Fired FBI Director James Comey's Senate Intelligence Committee testimony this week that he felt "queasy" amid an assertion former Attorney General Loretta Lynch was providing cover for Hillary Clinton last summer is enough to prompt a Senate Judiciary Committee investigation, Sen. Dianne Feinstein, D-Calif., said Sunday.
"I would have a queasy feeling, too, though, to be candid with you," Feinstein told CNN host Brianna Keilar on "State of the Union." "I think we need to know more about that, and there's only one way to know about it, and that's to have the Judiciary Committee take a look at that."
Feinstein then pivoted back to a potential Senate Judiciary Committee investigation into whether Comey's testimony and President Donald Trump's combined actions might be able to build a case of obstruction of justice.

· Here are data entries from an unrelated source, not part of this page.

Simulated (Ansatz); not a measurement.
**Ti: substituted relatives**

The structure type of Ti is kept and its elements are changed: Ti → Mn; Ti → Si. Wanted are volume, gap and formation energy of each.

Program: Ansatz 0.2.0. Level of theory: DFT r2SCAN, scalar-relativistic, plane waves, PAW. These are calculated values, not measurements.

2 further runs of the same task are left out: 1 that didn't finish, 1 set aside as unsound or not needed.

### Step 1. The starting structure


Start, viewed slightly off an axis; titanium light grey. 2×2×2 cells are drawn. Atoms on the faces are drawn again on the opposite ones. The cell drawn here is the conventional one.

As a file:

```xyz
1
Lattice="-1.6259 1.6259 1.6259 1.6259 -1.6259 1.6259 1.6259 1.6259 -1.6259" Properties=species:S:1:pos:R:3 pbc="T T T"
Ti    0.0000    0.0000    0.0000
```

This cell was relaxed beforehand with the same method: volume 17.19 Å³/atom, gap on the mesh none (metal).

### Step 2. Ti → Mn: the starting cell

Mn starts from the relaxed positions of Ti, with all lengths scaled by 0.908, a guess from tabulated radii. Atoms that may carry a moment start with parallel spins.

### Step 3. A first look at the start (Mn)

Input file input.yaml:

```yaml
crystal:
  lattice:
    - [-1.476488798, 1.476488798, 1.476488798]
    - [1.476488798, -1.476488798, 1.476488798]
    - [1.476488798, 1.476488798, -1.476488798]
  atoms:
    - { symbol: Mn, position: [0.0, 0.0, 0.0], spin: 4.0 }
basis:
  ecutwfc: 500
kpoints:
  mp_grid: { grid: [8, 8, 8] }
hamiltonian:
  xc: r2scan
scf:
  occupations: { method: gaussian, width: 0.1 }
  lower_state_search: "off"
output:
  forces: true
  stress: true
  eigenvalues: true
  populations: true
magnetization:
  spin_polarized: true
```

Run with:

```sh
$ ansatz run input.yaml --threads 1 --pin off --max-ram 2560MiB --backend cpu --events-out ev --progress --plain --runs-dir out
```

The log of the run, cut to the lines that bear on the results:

"Yes, but this is a separate investigation we're talking about, and I don't think we should mix the two," she told Keilar about the Lynch-Comey question. "Right now, this is the total integrity of the president of the United States. This is a very big deal, Brianna. It should be all hands on deck, and everybody should welcome a second committee getting involved, particularly on the technical legal aspects of obstruction of justice."
Sen. Feinstein, who serves on both the Judiciary Committee and Intelligence Committee, said the obstruction of justice case might hinge on the words from Comey's private moments with President Trump after the room was cleared of Attorney General Jeff Sessions, who employs the FBI Director appointed by the office of the president and, in this case, fired by the president.
"Now, 'Can't you just let it go,' are the words that are fairly indelibly impressed upon my mind," Sen. Feinstein told Keilar. "And there are no witnesses. If there are tapes, please — and the president's equivocal on this — bring those tapes forward."